If you used good objects, you'll only have to make the change in one place

IMO that's generally a retroactive statement because in practice have to be lucky for that to be true. An abstraction along one dimension -- even a good one, will limit flexibility in some other dimension.

Occasionally, everything comes into alignment and an opportunity appears to reliably-ish predict the correct abstraction the future will need.

Most every other time, you're better off avoiding the possibility of the really costly bad abstraction by resisting the urge to abstract preemptively.

[–] shasta@lemm.ee 3 points 1 week ago (1 children)

Generally true, but if the professor in this context was not a moron, he probably mentioned at the start of the class that he would be forcing a change to requirements part way through the course. Ideally, he would've specified what kind of changes this would be, in order for the students to account for that in their design. I think it's likely this happened, but the student was lacking so much experience he didn't understand that hint or what he needed to do in the design in order to later swap parameters more easily. I'm going to withhold judgement on this professor having only heard a biased account. It could've been a very good assignment, now being told from the perspective of a mediocre student.

I wasn't aware my mediocrity was on display.

Honestly, I liked the professor. When he had time to teach something he was clearly interested in, he did a great job of connecting. He didn't get to teach us OOP though because there was a staffing emergency. The person we did get normally taught Hardware, so he was basically just reading aloud the textbook. Poor guy.

And you're right, the professor did let us know that there was going to be a change of requirements partway through. But it wouldn't be a good lesson if he told us what was going to change, although he did give some examples from previous times he'd taught the course.

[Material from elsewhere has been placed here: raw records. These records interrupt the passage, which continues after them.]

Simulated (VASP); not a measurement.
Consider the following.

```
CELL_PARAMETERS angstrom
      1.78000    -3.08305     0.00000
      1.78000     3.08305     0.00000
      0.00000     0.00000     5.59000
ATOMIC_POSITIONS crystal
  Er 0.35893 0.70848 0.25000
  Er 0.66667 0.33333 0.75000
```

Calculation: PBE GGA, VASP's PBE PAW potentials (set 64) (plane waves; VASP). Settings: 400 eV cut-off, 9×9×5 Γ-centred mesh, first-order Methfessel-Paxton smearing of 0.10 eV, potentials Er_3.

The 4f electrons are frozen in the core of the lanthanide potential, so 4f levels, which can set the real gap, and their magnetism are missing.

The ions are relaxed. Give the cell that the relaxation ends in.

A lot of people got burned when the change came. For my part I thought I did pretty okay, the refactor didn't go perfectly but it was better than if I hadn't been prepared. But I've also written a bunch of really gross objects that served no purpose just because they might change later. As anything is, it's all about finding that happy medium

That's a fair assessment. It's kind of like the rule for premature optimization: don't.

With experience you might get some intuition about when it's good to lean into inheritance. We were definitely lacking experience at that point though.